Mimi is dead. Max’s Mimi. The one who the pet shop sales guy (and The Trolls!) wringed my arm to get with all that ‘they are soul mates, love birds belong together’ schmooze. Mimi, the one with the bright green feathers and the terrifying temperament. Mimi, baby blue feathered, gentle-natured Max’s cagemate and bird spouse… is dead.
Ever seen a dead bird? I have.
It was a Friday afternoon like so many Friday afternoons before it. I walked into the house with a swing in my step, grocery bags in hand and a smile on my face. I love Friday afternoons. Especially when it’s an off-weekend. Which it was. There was sleep to be had. There was a weekend braai to start preparing. There was my favourite woolly pajama pants to get into. There was fun to be had.

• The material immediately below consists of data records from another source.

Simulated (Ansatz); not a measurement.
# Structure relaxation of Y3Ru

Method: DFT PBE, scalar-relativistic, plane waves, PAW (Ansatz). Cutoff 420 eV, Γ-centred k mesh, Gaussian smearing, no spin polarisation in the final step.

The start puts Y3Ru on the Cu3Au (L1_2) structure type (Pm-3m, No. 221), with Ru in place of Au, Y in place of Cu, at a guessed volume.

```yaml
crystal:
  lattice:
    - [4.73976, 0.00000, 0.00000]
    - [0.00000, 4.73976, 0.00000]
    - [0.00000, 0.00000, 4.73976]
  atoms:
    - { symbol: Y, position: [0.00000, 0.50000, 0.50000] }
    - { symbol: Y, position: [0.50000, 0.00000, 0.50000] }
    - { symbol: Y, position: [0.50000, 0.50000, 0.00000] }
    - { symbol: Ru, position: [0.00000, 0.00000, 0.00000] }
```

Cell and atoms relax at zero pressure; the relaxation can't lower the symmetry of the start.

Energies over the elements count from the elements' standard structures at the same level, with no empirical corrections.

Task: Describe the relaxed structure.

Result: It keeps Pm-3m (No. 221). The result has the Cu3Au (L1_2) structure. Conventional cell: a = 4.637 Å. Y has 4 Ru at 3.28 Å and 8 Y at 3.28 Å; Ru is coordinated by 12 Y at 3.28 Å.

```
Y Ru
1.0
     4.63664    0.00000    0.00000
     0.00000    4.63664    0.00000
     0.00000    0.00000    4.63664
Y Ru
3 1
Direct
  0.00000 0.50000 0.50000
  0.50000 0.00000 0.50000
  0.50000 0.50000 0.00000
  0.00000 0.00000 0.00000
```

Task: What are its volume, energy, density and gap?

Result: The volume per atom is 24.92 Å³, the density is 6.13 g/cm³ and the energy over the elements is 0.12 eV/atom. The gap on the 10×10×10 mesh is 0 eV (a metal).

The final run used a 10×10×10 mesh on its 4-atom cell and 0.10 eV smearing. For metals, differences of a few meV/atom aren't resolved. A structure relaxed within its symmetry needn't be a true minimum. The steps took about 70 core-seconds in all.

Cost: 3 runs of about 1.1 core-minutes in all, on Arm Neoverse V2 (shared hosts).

“Maaaaxxx! Max and Miiiimi!” I yell merrily as I walk through the front door, casually throwing my handbag on the couch as I walked past, sauntering to their cage, where I was sure they would be. As they always are. Sitting side-by-side on their little white plastic ledge. Chirping excitedly, because they know that when ‘Mama’ gets home, the first thing she does, is give them a feather rub and bird seed treat. But there was none of that. There was no chirping. There was no cuddling side by side on their ledge. There was no joy.
What I did find though, in those last fatal seconds before I reached the newest members of our little single mom tripod family… was silence. Eerie silence. The type you get when you know something is wrong. Terribly, terribly wrong.
And it was.
Mimi was dead. She was lying on the floor of their bird cage home, flat on her back, cold as an ice cube and stiff as a stick. And Max? Max was standing on top of her. Yes, you read right. Her (easy-going, good-natured, loving) husband of the last couple of months… was standing on top of her, balancing on her bloated stomach, staring back at me in complete and utter silence.
It was gory. It was gruesome. It was single-handedly the scariest thing I have ever seen in my house.
I swear, if it wasn’t for the fact that I am a grown woman of above average weight and sensibility, I would have fainted right there, on the spot. “Oh my God… Max,” I whispered, shivering from head to toe. “What… how… what… oh my God, Max… what happened?!”
He didn’t answer me, though.
Not when I asked him. Not when I spun around to grab my cellphone for emergency backup (I can do a lot, but touching and actually picking up a dead bird I’ve grown to love, is not one of those things).
Not when the children came home and I tearily informed them of Mimi’s passing. In fact, it took two whole days and two whole nights before I would hear Max chirp again.
It’s been a week since Mimi left us, and a week since I found him standing on her dead body. My sister has offered that we find him a ‘new wife’ but I remain skeptical. I don’t think he’s ready. And even if he is, I certainly am not.